Although MSU (2-0 Big Sky, 4-1 overall) leads the Big Sky Conference in total offense, yards per play, rushing offense and is second in offensive pass efficiency, it has managed touchdowns on its first possession just twice in five games this season and three times the past seven games dating back to last season. While that isn’t bad, it followed a streak of four straight games with touchdowns on the first drive and six of the previous eight.

Montana State junior Justus Perkins/ by Jason Bacaj

“We get to be in a little bit more of that outside zone combined with the naked rollout, get out of the pocket play-action game” MSU head coach Brent Vigen said of having his quarterback under center. “Any coach would say that’s a harder piece to defend.
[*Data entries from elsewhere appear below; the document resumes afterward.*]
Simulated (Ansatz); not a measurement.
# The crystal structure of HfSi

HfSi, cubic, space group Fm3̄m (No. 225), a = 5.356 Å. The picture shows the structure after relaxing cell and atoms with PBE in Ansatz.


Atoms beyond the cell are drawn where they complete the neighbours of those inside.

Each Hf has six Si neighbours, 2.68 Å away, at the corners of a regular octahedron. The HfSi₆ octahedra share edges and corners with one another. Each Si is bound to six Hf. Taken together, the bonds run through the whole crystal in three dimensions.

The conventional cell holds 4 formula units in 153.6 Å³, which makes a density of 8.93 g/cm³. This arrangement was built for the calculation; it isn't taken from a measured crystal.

“I think, in particular, when we looked at that Weber gameplan, the things we did against them last year to get out on the edge, (we asked ourselves) how can we replicate it but make it look different to them. That was that transformational stage and I know we joked about it a little bit with the (San Francisco) 49ers (style of offense), but as a coach you pay attention whether it’s the 49ers, (Miami) Dolphins or (Buffalo) Bills. They’re all under center more now.

“I think it makes you re-think some things in wanting to build more of a down-the-field, play-action game, you want to be able to draw that defense up. That second and third level of defenders. I think it all goes together, I don’t think there was any particular ‘a-ha’ moment but it’s something offseason-wise we talked about, and that Weber game was kind of the time and place to implement it.”

In the Weber State matchup to open Big Sky Conference play, the Bobcats ran the ball into the teeth of the Weber State defense five straight times to start the game and the result was a three-and-out, followed by a 3rd-and-14 situation.

The next play saw Chambers execute a play-action fake that worked to perfection as it freed up wide receiver Clevan Thomas, Jr., who caught the ball short of the first down marker but managed to find his way to a 20-yard gain and a give birth to a new toy for the Bobcat’ offense.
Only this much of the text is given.